8. What’s your favorite genre to write? To read?
Historically it has been, for reading, science fiction. I cut my teeth on Asimov, Clarke, and Herbert (but not Heinlein or Tolkien, strangely enough — at least not until I was past my teen years and less prone to, shall we say, ‘exuberant overidentification’ with the worlds they created), plus rather more Star Wars and V tie-in novels than I would care to admit. And while SF is still a reading staple of mine, it has been eclipsed in my later years by fantasy and horror.
When I say ‘fantasy,’ I generally mean what I guess you’d call ‘urban’ fantasy – Simon R. Green’s Nightside series and Jim Butcher’s Dresden Files series being examples. Also some works from the more eccentric wings of fantasy, such as the books of Avram Davidson and Hal Duncan. Plus, of course, Terry Pratchett’s wonderful and expansive works, both Discworld-based and not. Horror has drawn me in as well, including works by Clive Barker and Stephen King.
I think what draws me to such material in reading is the visceral nature of dark fantasy and horror – the way a good writer can draw you into the moment, despite (or because of) the sheer weirdness of the situation. It’s also why I don’t read all that much of traditional ‘high’ fantasy – there’s nothing in it that really calls to me. Viscerality is also a key component of works I enjoy outside SF and fantasy, such as the mystery/crime works of Michael Connelly (the Harry Bosch series) and Jeff Lindsay (whose Dexter series is a concept I dearly wish I’d come up with).

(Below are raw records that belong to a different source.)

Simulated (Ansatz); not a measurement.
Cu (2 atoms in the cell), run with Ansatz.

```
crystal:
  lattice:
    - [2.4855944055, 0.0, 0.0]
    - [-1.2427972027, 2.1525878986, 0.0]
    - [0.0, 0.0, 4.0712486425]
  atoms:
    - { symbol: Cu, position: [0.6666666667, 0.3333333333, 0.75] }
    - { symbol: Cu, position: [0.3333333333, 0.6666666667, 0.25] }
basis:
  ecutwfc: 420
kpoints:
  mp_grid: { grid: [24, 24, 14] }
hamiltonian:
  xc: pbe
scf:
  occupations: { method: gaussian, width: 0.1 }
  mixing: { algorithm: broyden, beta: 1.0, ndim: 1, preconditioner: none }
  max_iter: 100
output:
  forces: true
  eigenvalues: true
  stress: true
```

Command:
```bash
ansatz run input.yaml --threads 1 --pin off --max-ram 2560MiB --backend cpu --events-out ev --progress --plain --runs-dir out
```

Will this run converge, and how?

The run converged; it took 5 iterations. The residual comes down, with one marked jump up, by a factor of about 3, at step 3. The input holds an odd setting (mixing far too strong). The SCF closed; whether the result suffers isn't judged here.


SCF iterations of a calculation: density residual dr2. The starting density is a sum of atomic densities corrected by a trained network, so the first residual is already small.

So it should be no surprise that my favorite genre to write, these days, is ‘dark/urban/fantasy/horror.’ Insofar as I might be expected to shoehorn Brutal Light into a category, that is where it would go. Visceral (and sometimes bloody) action, philosophical and metaphysical weirdness, and characters that (hopefully) show depth and some degree of realism as they try to deal with it all.